Diesel Tax Set to Increase in Many States, Including a 10-Cent Bump in Wyoming

By Michele Fuetsch, Staff Reporter

This story appears in the July 1 print edition of Transport Topics. Click here to subscribe today.

The diesel fuel tax will increase in a number of states across the nation  July 1, while Virginia and Maryland will begin charging new sales taxes that also will increase the cost of fuel.

In Wyoming, the tax on diesel and gasoline will increase 10 cents a gallon, bumping the state’s 14-cent fuel tax to 24 cents.

Connecticut on July 1 will reinforce its reputation for high fuel taxes by raising them even higher.



“It’s higher than anybody’s; it’s embarrassingly high,” said Michael Riley, president of the Motor Transport Association of Connecticut.

The diesel tax there will rise 3.7 cents to 54.9 cents a gallon, and the gasoline tax will increase 4 cents to 51 cents, Riley said.

Connecticut ties its gasoline tax to a formula based on gross tax receipts. Diesel is taxed by the gallon.

Elsewhere, North Carolina’s diesel tax will rise to 37.6 cents a gallon from 37.5 cents, and Nebraska’s will go to 26.3 cents from 24.6 — the result of state laws that index the fuel tax to rising prices overall. In addition, Vermont’s diesel tax will increase 2 cents to 31 cents a gallon.

California’s diesel tax will decline a penny — from 39 to 38 cents — because it has a complex tax system based on a combination of changing sales and fuel taxes.

The changes in Maryland, Virginia, Wyoming and Vermont, however, resulted from legislative action this year as states struggled to find transportation revenue to replace shrinking federal support.

“It’s certainly been really great to see a lot of traction at the state level because it brings that transportation investment dialogue, that public consciousness, that, frankly, doesn’t happen very often,” said Joung Lee, associate director for finance and business development for the American Association of State Highway and Transportation Officials.

However, the new funding plans didn’t happen overnight, Lee said. Instead, it took multiple attempts before lawmakers finally acted.

Wyoming lawmakers took about nine legislative sessions before they finally decided earlier this year to raise the fuel tax to generate road money, the state’s Department of Transportation Director John Cox said during a filmed interview for AASHTO’s news network.

“I think the reason it happened was the reality finally set in that we were getting further and further behind in terms of the condition of our infrastructure,” Cox said.

Maryland and Virginia also approved plans that raise the cost of diesel, but the plans also depend on Congress passing legislation that allows states to collect Internet sales taxes.

In Maryland, Gov. Martin O’Malley (D) signed a bill May 16 that phases in a sales tax on gasoline and diesel — 1% beginning July 1, rising to 3% by 2015, provided Congress passes the Internet bill.

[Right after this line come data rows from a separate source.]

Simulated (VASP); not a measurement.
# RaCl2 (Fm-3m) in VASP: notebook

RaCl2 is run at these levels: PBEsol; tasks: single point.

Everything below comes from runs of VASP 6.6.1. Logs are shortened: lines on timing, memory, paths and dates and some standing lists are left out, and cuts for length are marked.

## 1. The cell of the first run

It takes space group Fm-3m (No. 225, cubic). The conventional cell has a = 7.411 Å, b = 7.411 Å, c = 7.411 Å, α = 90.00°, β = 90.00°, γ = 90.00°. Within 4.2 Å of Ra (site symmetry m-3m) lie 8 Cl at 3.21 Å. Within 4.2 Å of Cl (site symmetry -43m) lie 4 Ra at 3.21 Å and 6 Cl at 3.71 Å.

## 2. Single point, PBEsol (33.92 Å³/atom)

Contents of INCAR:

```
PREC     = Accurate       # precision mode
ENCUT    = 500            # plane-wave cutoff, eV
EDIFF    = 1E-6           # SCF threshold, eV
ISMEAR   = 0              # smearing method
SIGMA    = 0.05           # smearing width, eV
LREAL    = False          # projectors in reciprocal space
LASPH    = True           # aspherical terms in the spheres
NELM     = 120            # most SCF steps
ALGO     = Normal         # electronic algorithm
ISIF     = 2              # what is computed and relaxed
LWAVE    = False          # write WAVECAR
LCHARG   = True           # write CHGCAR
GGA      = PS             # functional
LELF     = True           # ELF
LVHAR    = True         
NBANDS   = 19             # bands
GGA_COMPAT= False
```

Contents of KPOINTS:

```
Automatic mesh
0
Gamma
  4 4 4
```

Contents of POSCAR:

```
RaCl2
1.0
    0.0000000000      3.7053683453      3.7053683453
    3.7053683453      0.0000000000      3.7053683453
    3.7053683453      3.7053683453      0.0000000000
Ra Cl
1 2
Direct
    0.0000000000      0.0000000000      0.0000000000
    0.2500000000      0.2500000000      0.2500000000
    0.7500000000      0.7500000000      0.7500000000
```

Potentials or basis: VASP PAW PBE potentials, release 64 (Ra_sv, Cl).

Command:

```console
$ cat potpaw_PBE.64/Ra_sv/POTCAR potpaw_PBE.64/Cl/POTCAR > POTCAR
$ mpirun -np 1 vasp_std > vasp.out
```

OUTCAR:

“Basically, if Congress doesn’t take action on the Internet sales tax by 2015, then we get the rest of the tax,” said Louis Campion, president of Maryland Motor Truck Association, which opposed the plan.

If the bill — which was passed by the Senate but stalled in the House — fails, the sales tax will be 5% in 2016.

The new plan also indexes the diesel tax, meaning it could rise annually with the consumer price index. Together, the 1% sales tax and the indexing will add 3.8 cents to the state’s 24.25-cent diesel tax this year, Campion said.

Virginia’s $6 billion transportation plan, signed by Gov. Bob McDonnell (R) in March, also rests on the Internet sales tax bill.

Virginia’s 17.5-cent per gallon tax on diesel and gasoline disappears July 1, replaced by a wholesale fuel tax — 6% for diesel and 3.5% for gasoline. Unlike the per-gallon tax it replaces, though, the wholesale tax is indexed to statewide wholesale fuel prices.

And if the Internet sales tax does not pass by January 2015, the wholesale gasoline tax will be 5.1%, Virginia Secretary of Transportation Sean Connaughton said.

“We have tremendous confidence in the Congress of the United States to get legislation through shortly,” he said.

In addition to the wholesale fuel tax, the state’s general sales tax will increase July 1 — from 4% to 4.3% — to help fund transportation.

“We were very dependent on the very fragile motors fuels tax,” Connaughton said. “Now it’s a much broader structure that we believe will weather the changes in people’s driving habits and fuel consumption and vehicle standards.”